Having used them for a few years now, I can happily recommend krystal.co.uk

Their top tier (ruby) cloud hosting suits your requirements of both spec and price:
https://krystal.co.uk/cloud-hosting#pricing-table

Their customer service has always been top notch, too.

Decided to try this out, and they require you to scan your passport and send it to them to set up an account - seems OTT for a less than 3 pound per month purchase. I don't recall any other hosting company requiring this.
 
Decided to try this out, and they require you to scan your passport and send it to them to set up an account - seems OTT for a less than 3 pound per month purchase. I don't recall any other hosting company requiring this.

Based on the fact I have an account with them and that I recommended them, I just contacted their support team about this query and they responded with:

"If we've asked a potential new customer to provide this information it'll be for order verification processes usually due to inconsistencies in the order, to verify that we are actually receiving a legitimate order from the person named on the order."

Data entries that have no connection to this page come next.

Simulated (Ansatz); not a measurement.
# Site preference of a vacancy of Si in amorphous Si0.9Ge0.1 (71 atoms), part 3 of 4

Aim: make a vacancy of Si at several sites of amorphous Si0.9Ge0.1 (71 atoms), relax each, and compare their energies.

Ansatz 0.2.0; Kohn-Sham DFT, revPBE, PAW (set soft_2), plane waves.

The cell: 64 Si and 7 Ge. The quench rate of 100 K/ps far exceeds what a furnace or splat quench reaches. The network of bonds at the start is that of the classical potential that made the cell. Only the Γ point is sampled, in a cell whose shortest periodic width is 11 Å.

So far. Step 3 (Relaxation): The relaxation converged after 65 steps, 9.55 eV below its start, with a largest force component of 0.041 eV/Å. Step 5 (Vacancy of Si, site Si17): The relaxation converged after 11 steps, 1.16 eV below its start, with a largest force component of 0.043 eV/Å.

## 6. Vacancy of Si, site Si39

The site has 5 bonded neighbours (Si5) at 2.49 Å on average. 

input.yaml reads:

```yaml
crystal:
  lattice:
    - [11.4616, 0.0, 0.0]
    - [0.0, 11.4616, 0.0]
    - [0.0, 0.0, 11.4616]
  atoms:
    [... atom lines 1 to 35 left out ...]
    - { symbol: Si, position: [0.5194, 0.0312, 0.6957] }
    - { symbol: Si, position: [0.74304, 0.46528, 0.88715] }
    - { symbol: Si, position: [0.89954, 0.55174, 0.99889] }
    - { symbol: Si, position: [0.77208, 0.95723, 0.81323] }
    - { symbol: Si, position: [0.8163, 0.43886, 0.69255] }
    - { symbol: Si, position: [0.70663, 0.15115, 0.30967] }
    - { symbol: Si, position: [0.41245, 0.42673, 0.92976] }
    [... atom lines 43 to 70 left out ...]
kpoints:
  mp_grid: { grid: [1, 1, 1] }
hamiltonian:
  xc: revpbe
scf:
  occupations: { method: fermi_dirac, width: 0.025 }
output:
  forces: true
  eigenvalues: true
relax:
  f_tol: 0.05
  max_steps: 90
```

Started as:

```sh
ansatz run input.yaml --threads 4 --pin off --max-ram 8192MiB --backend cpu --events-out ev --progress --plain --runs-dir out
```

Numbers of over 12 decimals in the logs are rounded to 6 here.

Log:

I mentioned that other hosting companies don't require this level of stringency. Their response:

"For the vast majority of orders we don't either - Obviously I can't discuss specifics of someone else's order but we'd typically ask for a copy of ID if for example we receive an order with UK-based address details supplied but the order and payment are made from abroad, essentially to verify that the customer's card isn't being used fraudulently"

In my opinion, this is a good thing. You may have other thoughts, though. I hope this helps.
 
Based on the fact I have an account with them and that I recommended them, I just contacted their support team about this query and they responded with:

"If we've asked a potential new customer to provide this information it'll be for order verification processes usually due to inconsistencies in the order, to verify that we are actually receiving a legitimate order from the person named on the order."

I mentioned that other hosting companies don't require this level of stringency. Their response:

"For the vast majority of orders we don't either - Obviously I can't discuss specifics of someone else's order but we'd typically ask for a copy of ID if for example we receive an order with UK-based address details supplied but the order and payment are made from abroad, essentially to verify that the customer's card isn't being used fraudulently"

In my opinion, this is a good thing. You may have other thoughts, though. I hope this helps.

Agreed. We the hosting companies pick up the cost of fraud. A little extra vigilance if some things don't match is a good thing.
 
Based on the fact I have an account with them and that I recommended them, I just contacted their support team about this query and they responded with:

"If we've asked a potential new customer to provide this information it'll be for order verification processes usually due to inconsistencies in the order, to verify that we are actually receiving a legitimate order from the person named on the order."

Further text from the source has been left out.